This repository contains scripts for generating the NEBULA dataset, a postcode-level dataset for neighbourhood energy modelling.
- A conference paper introducing this dataset - NeurIPS 2024 Climate Change AI
- Work that uses this dataset BuildSys 2024 Benchmarking paper
- Data Descriptor Paper - coming soon.
# Create new environment
conda create -n nebula python=3.10
# Activate environment
conda activate nebula
# Install requirements
pip install -r requirements.txt
conda install conda-forge::libgdal==3.6.4
# libtiff==4.5.0
- Building Stock Data (Verisk)
- Postcode Shapefiles (Edina)
Conversations with OS indicated postcodes shapefiles are open access data but we reccomned user download them themselves from accredited sources.
Place these files in the input_data_sources
directory, or download from our Zip:
- Gas and Electricity Data (DESNZ, 2022)
- ONS UPRN to Postcode Mapping (2022)
- Building Floor Count Global Averages
- Census 2021 Statistics
- Census 2021 Postcode-Output Area-Region Mappings
- Output Areas 2011-2021 Mapping
- Postcode Areas: area of postcodes (dervied from postcode shapefiles)
- Climate Data (HAD-UK Monthly Temperature, 2022)
input_data_sources/ # Input data files
├── census_2021/
├── climate_data/
├── energy_data/
├── lookups/
│ ├── oa_lsoa_2021/ # OA to LSOA mapping
│ └── oa_2011_2021/ # OA conversion lookup
├── ONS_UPRN_DATABASE/
├── postcode_areas/
└── urban_rural_2011/
batches/ # Processing batch lists
src/ # Source code
intermediate_data/ # Temporary processing files - sub-themes results stored here
├── age/
├── census_attrs/
├── fuel/
├── temp_data/
└── type/
final_dataset/ # Output files
├── NEBULA_data_filtered.csv
├── Unfiltered_processed_data.csv
└── attribute_logs/ # Logs for building stock batch calculations - shows counts of records in each batch
├── age_log_file.csv
├── fuel_log_file.csv
│ └── fuel_log_file.csv
main.py # Process for generating whole dataset if running locally
split_onsud.py # If running on HPC - stage 1 generates batch files
generate_building_stock.py # HPC python wrapper
nebula_job.sh # If running on HPC - bash script to submit multiple batches
submit_nebula.sh # If running on HPC - slurm submit for single batch
create_global_averages.py #Script for generating the global averages table. We include the 2022 global averages in intermediate data. Script provded for reference.
© 2024 Grace Colverd
This code is licensed under a Creative Commons Attribution-NonCommercial-ShareAlike 4.0 International License. To view a copy of this license, visit http://creativecommons.org/licenses/by-nc-sa/4.0/
For commercial use, please contact: [email protected].

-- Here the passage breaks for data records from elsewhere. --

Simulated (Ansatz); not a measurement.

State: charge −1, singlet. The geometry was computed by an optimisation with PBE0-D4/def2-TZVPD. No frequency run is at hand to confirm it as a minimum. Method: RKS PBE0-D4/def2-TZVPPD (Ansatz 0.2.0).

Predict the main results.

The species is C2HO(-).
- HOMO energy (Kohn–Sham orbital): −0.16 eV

The processed dataset is available under an open licence - please see the accompanying paper for details.
- Install dependencies from requirements.txt
- Place input data in appropriate directories
- Configure variables in main.py as needed
- Run the processing pipeline:
python main.py
- Generate the batches of 10k
split_onsud.py
- Update slurm scripts nebula_job.sh and submit_nebula.sh to run fuel, age and typology calculation
- Submit multiple jobs using nebula_job.sh
- When all themes finished calculting, update main.py to just call the post process section
The pipeline generates postcode-level statistics including:
- Building age and type distributions
- Temperature data (HDD/CDD)
- Census demographics
- Building statistics and averages
- We batch up the process of converting the building stock dataset into postcode attributes (themes: building stock, typoloy and age). This enables better logging and multi threading. Current set up is to process each region seperartely and split into batches of 10k postcodes.
- We provide two generation routes: local and HPC genreation. For one region: running locally takes an estimated 48 hours. Multi threading can speed this up.
- When running on HPC, we submit each type / region / batch as a seperate job. Using a 8GB (3 CPUS) job, each 10k batch takes approx. 1.5 hours for fuel and 20 minutes for age/tpye. Total run time: (152 * 1.5) + (2 * 152 * .3) = 319 hours.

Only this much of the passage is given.